As excited as many are about an American folk/rock singer composer winning the Nobel Prize for Literature, the economic prize is also worthy of mention here. First though, my favorite song lyrics of Mr. Dylan:
I ain’t gonna work on Maggie’s farm no more
No, I ain’t gonna work on Maggie’s farm no more
Well, I wake in the morning
Fold my hands and pray for rain
I got a head full of ideas
That are drivin’ me insane
It’s a shame the way she makes me scrub the floor
I ain’t gonna work on Maggie’s farm no more
I ain’t gonna work for Maggie’s brother no more
No, I ain’t gonna work for Maggie’s brother no more
Well, he hands you a nickel
He hands you a dime
He asks you with a grin
If you’re havin’ a good time
Then he fines you every time you slam the door
I ain’t gonna work for Maggie’s brother no more
I ain’t gonna work for Maggie’s pa no more
No, I ain’t gonna work for Maggie’s pa no more
Well, he puts his cigar
Out in your face just for kicks
His bedroom window
It is made out of bricks
The National Guard stands around his door
Ah, I ain’t gonna work for Maggie’s pa no more
I ain’t gonna work for Maggie’s ma no more
No, I ain’t gonna work for Maggie’s ma no more
Well, she talks to all the servants
About man and God and law
Everybody says
She’s the brains behind Pa
She’s sixty eight, but she says she’s fifty four
I ain’t gonna work for Maggie’s ma no more
Many of Dylan’s interpreters suggest this is a criticism of capitalism or of the military industrial complex. That actually leads us to a chat about the economic prize this year, given to Oliver Hart and Bengt Holmström for their contributions to contract theory. (Disclaimer: not only am I not an economist or a lawyer, my understanding of these theories is very casual and centered on my community organizing work. I may over or understate many of these theories and will always edit when better information comes my way. Feel free to add to my knowledge via email as needed.)

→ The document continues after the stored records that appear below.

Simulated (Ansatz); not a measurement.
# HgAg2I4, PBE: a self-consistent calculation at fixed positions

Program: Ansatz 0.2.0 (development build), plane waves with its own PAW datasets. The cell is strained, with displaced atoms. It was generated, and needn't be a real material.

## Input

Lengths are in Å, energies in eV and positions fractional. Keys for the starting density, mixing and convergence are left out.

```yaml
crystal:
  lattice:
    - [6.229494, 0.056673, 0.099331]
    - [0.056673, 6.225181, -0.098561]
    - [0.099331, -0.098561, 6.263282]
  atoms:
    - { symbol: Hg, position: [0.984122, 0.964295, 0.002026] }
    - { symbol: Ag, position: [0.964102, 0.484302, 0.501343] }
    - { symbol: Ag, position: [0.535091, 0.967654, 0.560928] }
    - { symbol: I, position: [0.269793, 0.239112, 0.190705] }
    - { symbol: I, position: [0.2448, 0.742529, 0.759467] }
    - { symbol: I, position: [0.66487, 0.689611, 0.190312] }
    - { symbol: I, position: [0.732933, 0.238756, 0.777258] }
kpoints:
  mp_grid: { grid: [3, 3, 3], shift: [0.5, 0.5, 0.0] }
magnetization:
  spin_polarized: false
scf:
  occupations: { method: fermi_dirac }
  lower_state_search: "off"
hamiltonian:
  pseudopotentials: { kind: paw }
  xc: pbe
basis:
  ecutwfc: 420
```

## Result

Contract theory focuses on the relationship between the parties in a contract, especially those which are asymmetrical in terms of how much information each side has access. The world contains scads of examples of information asymmetry: citizens and media, citizens and police or the military, employees-employers, consumers and technology providers etc. When one party has access to more information than the other, the fairness of the contract should be questioned. The other contract issue relevant to markets and farmers is what are called incomplete contracts. This covers the likelihood that a contract in present time cannot always cover every possible outcome and so often must be renegotiated at some time; in th, t case it is possible that renegotiation can go off the rails because of lack of trust.
In many ways, these scenarios describe much of what drove farmers and their advocates to the creation of the alternative food and farming movement. The desire for fairness and trust for both producers and for eaters led to transparency being one our chief indicators of success and in keeping the heart of our movement in direct marketing channels which offer simple ways to create fairness. But even within those models, there can be an information asymmetry. For example, some farmers markets have created systems where information only flows from vendor to market and not the other way around. In others, vendors cling to systems that ask little of them as far as information sharing with the market. One way to gauge whether this is an unequal contract is at the time that the agreement is being changed.
Still, the very nature of the mutual dependency and face to face nature of farmers markets and their vendors can usually correct these small imbalances. Same goes for other type of direct marketing contracts, especially CSAs which began as simple contractual relationships between producers and eaters for a single season and a single farm. More recently, some CSA relationships have become imbalanced: like when a farmer offers a member a credit for a bad season, even though the contract in a CSA explicitly states that the shopper loses their investment if the crop fails. Or, when a CSA farmer begins to morph into an aggregator of goods from nearby farms and cottage industry producers without creating a updated contract with their shoppers that outlines the new rules of bringing those goods to the shopper.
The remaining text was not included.